In March, Tom Hunt, Director of Treasury Services at the Association of Financial Professionals (AFP) hosted a webinar about determining the true cost of payments. He was joined by Mark Penserini (Corpay), David Deranek (Health Care Service Corporation) and Bridget Meyer (Redbridge).
As the webinar made clear, there are now many different types of payment methods available to consumers and businesses, from traditional checks and ACH payments to electronic and digital options. While each method has its benefits, they also have associated costs. Determining the true cost of each payment method is important for companies to understand their financial impact.
Deranek says his organization uses a “combination of bank fee software, our treasury management system and something we call our ‘tier database.’ We’re really putting a lot of effort into it.” He says the company is conducting a modernization project because “we can’t do it manually. It’s just too overwhelming.”
A survey by AFP of cost awareness shows that most organizations are either aware or extremely aware of the costs associated with payments, depending on the type of payment. For example, 40% of survey respondents indicated that they are aware of the costs of checks, while 45% said they were extremely aware of these costs. So there is a high level of awareness of the costs. But how can organizations effectively calculate such costs?
Choosing a model for determining payment costs
Meyer offers some advice on how companies can calculate the true cost of different payment methods. The initial step is to isolate all charges related to the payment type, including those hiding in other product families.
“The first challenge to any project is the accessibility of data,” she says. “You need to understand if you’re going to be building this for a single bank or all of your banks. It’s not as simple as just looking at a PDF statement.”
Bank statements can also lack transparency. “Banks can add additional charges in the general account services section for credit and debit postings. You have to decide how accurate you want to make your model for determining payment costs.”
After the data for the model has been gathered, all one-time setup fees need to be removed. For Meyer, this approach to cost analysis is like a “jigsaw puzzle” because it involves assembling and putting together the various pieces. “Are we going to keep or remove all hard charges, exceptions, reporting, etc. Or are we taking them out and just focus on core processing charges? That’s going to be activity-based charges. It’s a big decision.”
Once this step is done, payments and collections need to be separated. “It may seem obvious, but it’s not that simple,” says Meyer.
After the data has been gathered and the decisions regarding modeling have been determined, it’s time to think about the divisor. As Meyer notes, “You can’t just take all of these line items that you’ve isolated on your analysis statement and add the volumes.” Instead, you need to isolate specific trigger volumes of line items to avoid duplication.

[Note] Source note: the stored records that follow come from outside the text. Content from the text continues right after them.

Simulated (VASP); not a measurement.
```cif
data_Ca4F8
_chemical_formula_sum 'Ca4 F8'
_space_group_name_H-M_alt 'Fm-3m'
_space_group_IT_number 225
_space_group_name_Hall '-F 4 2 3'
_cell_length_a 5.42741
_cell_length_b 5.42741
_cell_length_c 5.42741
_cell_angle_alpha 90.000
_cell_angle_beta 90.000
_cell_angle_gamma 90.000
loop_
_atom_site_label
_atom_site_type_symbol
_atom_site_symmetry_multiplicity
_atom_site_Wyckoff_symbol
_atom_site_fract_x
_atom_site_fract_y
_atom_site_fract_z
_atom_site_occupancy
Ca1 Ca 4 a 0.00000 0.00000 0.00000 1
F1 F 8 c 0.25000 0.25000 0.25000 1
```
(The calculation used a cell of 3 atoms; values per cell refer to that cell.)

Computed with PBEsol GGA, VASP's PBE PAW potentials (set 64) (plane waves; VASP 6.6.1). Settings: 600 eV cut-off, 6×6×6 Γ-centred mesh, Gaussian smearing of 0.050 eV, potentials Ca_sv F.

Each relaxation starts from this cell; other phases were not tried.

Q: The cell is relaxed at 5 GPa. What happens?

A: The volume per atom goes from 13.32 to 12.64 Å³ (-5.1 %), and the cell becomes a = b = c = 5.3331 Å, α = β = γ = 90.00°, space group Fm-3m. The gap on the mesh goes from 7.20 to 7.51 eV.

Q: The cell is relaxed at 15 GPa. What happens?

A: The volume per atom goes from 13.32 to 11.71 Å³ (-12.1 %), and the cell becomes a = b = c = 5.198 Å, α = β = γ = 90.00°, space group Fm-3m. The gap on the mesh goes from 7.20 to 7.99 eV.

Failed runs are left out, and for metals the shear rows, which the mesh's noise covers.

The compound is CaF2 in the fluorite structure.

One service line does not tell the whole story. Including other items like ancillary costs, fraud charges and maintenance fees, for example, is very important. Meyer says the key question to ask is, “If I were to completely change from ACH to RTP transactions tomorrow, which services would go away?” Any services that would not disappear should be included in the model.
How AFP codes help
AFP codes allow organizations to sort data by product so they can easily identify the various charges on their statements. Each has a designated product family in the product code structure. Assigning the correct AFP codes makes it possible to easily filter prices and volumes. However, it is also important not to double any volumes.
Meyer says that ACH payments can be the most difficult product family to calculate correctly. This is because in many cases, banks do not differentiate between debits and credits. There are additional fees for credit postings in general services. And significant maintenance charges can swing results.
A case study in determining payment costs
HCSC offers a case study in managing bank fees. The company is currently implementing a payment modernization project that involves standardizing data. As part of this effort, the treasury department is trying to create a new foundation for evaluating both the company’s payment cost and its overall cost in bank fees.
“We know our business is swimming in data and we need to make sure that we’re in a position to use that data to make more informed decisions for the profitability of our business,” says Deranek.
The future is digital
One of the company’s main focuses is moving more payments to a digital format. “Obviously, you want to be more digital in your payments, but there are still those aspects where you’re doing checks. You can’t get away from it. It’s a slow process to convert it,” says Deranek.
According to the AFP survey, about 73% of responding organizations are currently moving B2B payments away from paper checks to electronic payments. The primary reasons for this shift are fraud prevention, reduced costs and increased efficiency.
While there may be some pain points when adopting automated payment solutions – including a lack of IT resources, existing supplier relationships (which would require a major effort to update) and multiple workflows – doing so can lead to operational efficiencies and make determining the true cost of payments easier.
Understanding costs propels the future
Understanding your true cost of payments is not an easy task. There are a number of factors involved, and considerable time and effort is required. However, taking the time to determine your true cost of payments will allow you to make informed decisions, build bridges across all departments and better prepare for the future.